Los Angeles Unified has hired a school district insider to lead its troubled information technology office.
Shahryar Khazei succeeds Ron Chandler, the district's last chief information officer, who resigned abruptly last year as problems with the LAUSD’s new student data system wreaked havoc at Los Angeles schools.
Superintendent Ramon Cortines' selection of Khazei, the district's deputy chief information officer, places a 30-year LAUSD employee and mechanical engineer by training in charge of the office that runs technology operations for the district.
The office has been at the center of management issues with two major technology programs that contributed to both Chandler's departure and the resignation of former Superintendent John Deasy.
A school district investigation of last year's meltdown of MiSiS, the district's student data system, found that faulty management of the project’s various moving parts was to blame.
Khazei, who was picked from an applicant pool of 200, worked on the data system’s technology, according to Diane Pappas, the superintendent's chief advisor on the MiSiS recovery program.
“He was on the network side of the project, not part of the project management team, not part of the application, but strictly on the network side,” Pappas said. “The problem was the MiSiS application and all of the other issues, and it was absolutely not ready to be rolled out.”
“[Khazei]'s got great depth of technical knowledge and expertise. He's been working in urban education. He knows schools, knows the school district,” she said.
The district could not immediately provide the salary for his new post.
In a written statement, Cortines said he’s confident Khazei can help fix the student data system. That job, Pappas said, will take another two years.
In his May 15 update on continuing fixes to the MiSiS system, Cortines said: “While the system has been improving steadily since a troubling start to the school year, there is still much to be addressed.”

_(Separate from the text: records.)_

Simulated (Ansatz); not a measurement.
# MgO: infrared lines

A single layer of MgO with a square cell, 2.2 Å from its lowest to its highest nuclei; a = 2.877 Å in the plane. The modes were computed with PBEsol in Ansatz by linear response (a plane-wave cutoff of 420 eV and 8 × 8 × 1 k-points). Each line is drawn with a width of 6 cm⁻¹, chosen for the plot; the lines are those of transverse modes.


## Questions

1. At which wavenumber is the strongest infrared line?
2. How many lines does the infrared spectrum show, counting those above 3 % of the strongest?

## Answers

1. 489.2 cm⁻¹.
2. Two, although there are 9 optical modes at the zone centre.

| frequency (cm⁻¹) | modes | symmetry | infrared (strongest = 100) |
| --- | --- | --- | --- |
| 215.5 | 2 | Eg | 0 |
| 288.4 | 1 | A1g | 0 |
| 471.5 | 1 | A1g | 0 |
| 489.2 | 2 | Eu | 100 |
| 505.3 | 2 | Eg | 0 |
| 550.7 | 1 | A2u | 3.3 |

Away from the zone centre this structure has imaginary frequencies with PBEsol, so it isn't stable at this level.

Khazei will also help oversee the future of the $1.3 billion iPad program, which Cortines has all but abandoned. The initiative, championed by Cortines' predecessor, aimed to get a tablet in the hands of each district student, but it has been problem-plagued.
A federal investigation into the iPad bidding process led the FBI to cart out boxes of documents from district offices in December. The action followed publication by KPCC of emails that revealed the district had been in talks with computer giant Apple and software publisher Pearson long before the bidding process was formally opened.
Last month, district wrote to Apple to demand a multimillion-dollar refund for nonfunctioning curriculum software from Pearson that was installed on the iPads.